3.1 Problem Formulation and Overview of LaPR

Let $\mathcal{B}=\{(I_{i}^{p},L_{i}^{p})\}_{i=1}^{N}$ be a database of candidate prompt, where $I_{i}^{p}$ is a prompt image and $L_{i}^{p}$ is its label (e.g., depth map, segmentation mask, or colorized images). At inference, a query image $x_{q}$ arrives with an unobserved label $y_{q}$ .

VICL demonstrative prompt selection seeks the single best prompt $c_{q}^{\star}\in\mathcal{B}$ for the query $x_{q}$ . A formal objective is

c_{q}^{\star}\in\arg\max_{(I_{i}^{p},L_{i}^{p})\in\mathcal{B}}\mathcal{S}_{\text{task}}\big(\Psi\big(x_{q},(I_{i}^{p},L_{i}^{p})\big),\,y_{q}\big).

(1)

Here $\Psi(x_{q};(I_{i}^{p},L_{i}^{p}))$ denotes the prediction, $\mathcal{S}_{\text{task}}$ is the task-specific metric, $c_{q}^{\star}$ is the selected best prompt from $\mathcal{B}$ .

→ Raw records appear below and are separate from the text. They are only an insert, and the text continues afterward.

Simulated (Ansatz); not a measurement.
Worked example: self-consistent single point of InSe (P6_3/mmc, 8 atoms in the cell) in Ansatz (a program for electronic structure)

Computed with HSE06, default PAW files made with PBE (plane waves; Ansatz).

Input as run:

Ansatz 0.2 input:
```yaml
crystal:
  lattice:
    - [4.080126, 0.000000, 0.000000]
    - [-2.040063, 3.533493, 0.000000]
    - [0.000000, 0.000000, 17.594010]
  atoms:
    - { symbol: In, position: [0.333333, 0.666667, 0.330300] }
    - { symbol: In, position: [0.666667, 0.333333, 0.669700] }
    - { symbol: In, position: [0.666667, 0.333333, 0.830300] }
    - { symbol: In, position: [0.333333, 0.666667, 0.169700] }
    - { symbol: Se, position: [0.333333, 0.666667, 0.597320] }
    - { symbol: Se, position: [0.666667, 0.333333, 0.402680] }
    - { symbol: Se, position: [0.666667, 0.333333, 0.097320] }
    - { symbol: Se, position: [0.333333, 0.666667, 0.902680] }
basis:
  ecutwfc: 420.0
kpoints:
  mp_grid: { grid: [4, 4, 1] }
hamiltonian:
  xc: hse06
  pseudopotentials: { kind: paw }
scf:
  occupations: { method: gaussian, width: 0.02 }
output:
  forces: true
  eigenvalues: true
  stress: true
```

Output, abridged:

In practice we instantiate the selector by either prompt retrieval or prompt rerank within one formulation. For prompt retrieval we encode prompts $z_{i}^{I}=f(I_{i}^{p})\in\mathbb{R}^{d}$ and the query $u_{q}=f(x_{q})\in\mathbb{R}^{d}$ , compute similarity score $s_{\mathrm{ret}}(q,i)=\sigma(u_{q},z_{i}^{I})$ , and select $i^{\star}=\arg\max_{i\in[N]}s_{\mathrm{ret}}(q,i)$ with $c_{q}^{\star}=(I_{i^{\star}}^{p},L_{i^{\star}}^{p})$ . For prompt rerank we are given a candidate pool $\tilde{\mathcal{C}}_{q}=\{(I_{i_{m}}^{p},L_{i_{m}}^{p})\}_{m=1}^{M}\subset\mathcal{B}$ and evaluate a query-conditioned listwise scorer to obtain score vector $\mathbf{s}_{\mathrm{re}}(q,\tilde{\mathcal{C}}_{q})=g\!\big(x_{q},\{I_{i_{m}}^{p}\}_{m=1}^{M}\big)\in\mathbb{R}^{M}$ , then choose $m^{\star}=\arg\max_{m\in[M]}[\mathbf{s}_{\mathrm{re}}(q,\tilde{\mathcal{C}}_{q})]_{m}$ and set $c_{q}^{\star}=(I_{i_{m^{\star}}}^{p},L_{i_{m^{\star}}}^{p})$ , where $f:\mathcal{X}\to\mathbb{R}^{d}$ is an image encoder, $\sigma:\mathbb{R}^{d}\times\mathbb{R}^{d}\to\mathbb{R}$ is a similarity function, and $g$ maps a query and an image list to a score vector in $\mathbb{R}^{M}$ .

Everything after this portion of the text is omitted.